Afterwards, I tried out the last two notations repeatedly and saw the same result as before: a changed hash after every restart of the MeshCentral server component.
meshcentral | Loaded non-RSA web certificate at https://my.domain.tld, SHA384: 1bbec5b5411f89d9d3449b99c0556b5567135d2d0d86b2d945fd9814cd8f0f71972d1617250a99892882dd122b71d90e.
meshcentral | Loaded non-RSA web certificate at https://my.domain.tld, SHA384: 2ce8f25d77227091090f724472bd337f7c66540be541618bbf5397f1d507504ab8357566d6bae12df878c467914f0a6d.
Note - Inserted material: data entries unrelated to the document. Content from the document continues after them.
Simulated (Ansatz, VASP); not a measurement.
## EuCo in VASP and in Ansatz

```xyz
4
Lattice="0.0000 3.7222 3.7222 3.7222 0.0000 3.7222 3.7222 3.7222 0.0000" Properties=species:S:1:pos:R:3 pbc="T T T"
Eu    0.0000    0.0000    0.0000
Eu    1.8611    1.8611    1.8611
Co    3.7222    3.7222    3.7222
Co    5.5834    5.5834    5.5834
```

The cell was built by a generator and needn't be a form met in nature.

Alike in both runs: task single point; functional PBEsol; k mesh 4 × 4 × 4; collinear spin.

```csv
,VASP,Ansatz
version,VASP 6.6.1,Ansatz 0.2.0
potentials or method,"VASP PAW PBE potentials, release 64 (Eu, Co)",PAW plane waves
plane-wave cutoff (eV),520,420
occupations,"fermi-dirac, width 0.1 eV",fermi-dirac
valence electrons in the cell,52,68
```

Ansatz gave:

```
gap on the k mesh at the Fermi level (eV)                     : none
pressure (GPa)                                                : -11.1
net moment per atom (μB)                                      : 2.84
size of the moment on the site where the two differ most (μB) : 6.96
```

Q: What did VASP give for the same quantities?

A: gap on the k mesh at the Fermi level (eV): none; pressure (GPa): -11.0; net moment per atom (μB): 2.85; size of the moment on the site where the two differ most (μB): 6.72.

meshcentral | Loaded non-RSA web certificate at https://my.domain.tld, SHA384: 3a5d008c915d25f2d0006598cf2a5b48e0a9cd96f81195cc470a36cea757cfc75f515b50e2c8b66511c83485eda6cfa6.
meshcentral | Loaded non-RSA web certificate at https://my.domain.tld:443, SHA384: 2ce8f25d77227091090f724472bd337f7c66540be541618bbf5397f1d507504ab8357566d6bae12df878c467914f0a6d.
meshcentral | Loaded non-RSA web certificate at https://my.domain.tld:443, SHA384: 6b48c43f72f57ca93ca9e9b296766cc6ab60057ab8aeb14e733222122c5bc750b6b990bc491e874e77aaabe743dc81c5.
meshcentral | Loaded non-RSA web certificate at https://my.domain.tld:443, SHA384: c90d46305e6575c1c1b672756990d90a7db2098a4da236fd06b3994f447ac0f9d8304637ffe6907ccff8b561c8536c98.
Based on the fact that there is a limited amount of hashes that it seems to cycle through (there is one repetition above), what I assume is happening here is that MeshCentral is fetching certificates from my other subdomains, all of which use ECDSA certificates. I can't imagine how or why it would be doing that, though.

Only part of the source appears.